So, first we amputated most of the last two verses, and swapped out one pair of lines in verse 4 for its compatriot in verse 3. There were problems with the scansion that I couldn't iron out and, rather than continue to fight with it, we decided to just shorten the song. Three verses of that wandering melody would probably be more than enough, right?
At Novice Tourney, I brought sheet music along and gave it to two members of Clan Cambion, Mistress Fevronia and a lady called "Sue" (I suspect that's her mundane name). We worked through it and Baron Igor offered his considered opinion on the period tune: "It sucks!" He suggested composing an original tune for the words, which he did like.
And I am forced to admit that I'm not a fan of troubador music in general. It does wander and lacks a strong tonal center. But we had committed to this! And we pressed on. Lady Patricia arrived later and we sang it through, not entirely together. With enough practice, I'm sure we would have nailed it, but our interpretations of the melismas didn't always match. So we tried it as a dramatic reading.

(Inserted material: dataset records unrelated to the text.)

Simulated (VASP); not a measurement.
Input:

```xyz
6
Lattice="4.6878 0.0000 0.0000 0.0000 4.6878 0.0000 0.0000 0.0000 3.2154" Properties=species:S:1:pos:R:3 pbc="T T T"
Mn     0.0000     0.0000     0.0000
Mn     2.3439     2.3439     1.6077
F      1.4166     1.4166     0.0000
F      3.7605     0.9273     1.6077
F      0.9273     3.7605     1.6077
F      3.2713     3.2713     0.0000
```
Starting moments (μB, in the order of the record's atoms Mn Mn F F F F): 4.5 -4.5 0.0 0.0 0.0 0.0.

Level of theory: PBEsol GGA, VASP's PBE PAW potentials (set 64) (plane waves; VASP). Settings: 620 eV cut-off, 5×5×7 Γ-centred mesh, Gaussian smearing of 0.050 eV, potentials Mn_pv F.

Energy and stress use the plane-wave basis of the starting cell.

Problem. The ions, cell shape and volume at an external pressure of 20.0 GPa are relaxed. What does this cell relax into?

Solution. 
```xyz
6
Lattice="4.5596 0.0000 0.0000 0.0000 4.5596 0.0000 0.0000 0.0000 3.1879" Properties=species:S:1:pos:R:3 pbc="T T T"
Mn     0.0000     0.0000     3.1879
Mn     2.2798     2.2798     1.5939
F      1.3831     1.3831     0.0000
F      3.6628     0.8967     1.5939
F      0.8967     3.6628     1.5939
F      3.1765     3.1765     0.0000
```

That really worked, and that was what we went with. Lady Patricia played the first two lines of music as a prelude. I read the first verse, Lady Patricia the second, and we alternated lines for the last one, reading our finale: "Better than prisoner: be dead!" together. The king seemed to like it.
There is a lot of medieval music out there that I think people would like, if they gave it a chance. The troubador corpus is not that music. Having been up close and personal with this song for a while, I think I can see some of the beauty that's there, but it's really not accessible to our ears. You have to work at liking it.
The works of the troubadors were key in defining medieval concepts like chivalry and courtly love. They deserve more exposure. But would it, philosophically, be wrong to write new tunes for them? Perhaps in the style of the trouveres, the northern neighbors of the troubadors? If, as Timothy McGee suggests, medieval monophony is "heightened poetry" and the music is primarily in service to the words, and if we are primarily concerned with presenting the words to a wider audience, can we reinvent the music? Or would it be more intellectually honest to give a spoken-word performance, perhaps with authentic musical accompaniment?
And what about those troubador poems without music accompanying them?
I could argue either side, I think, and I'm not sure right now what I think the better answer is.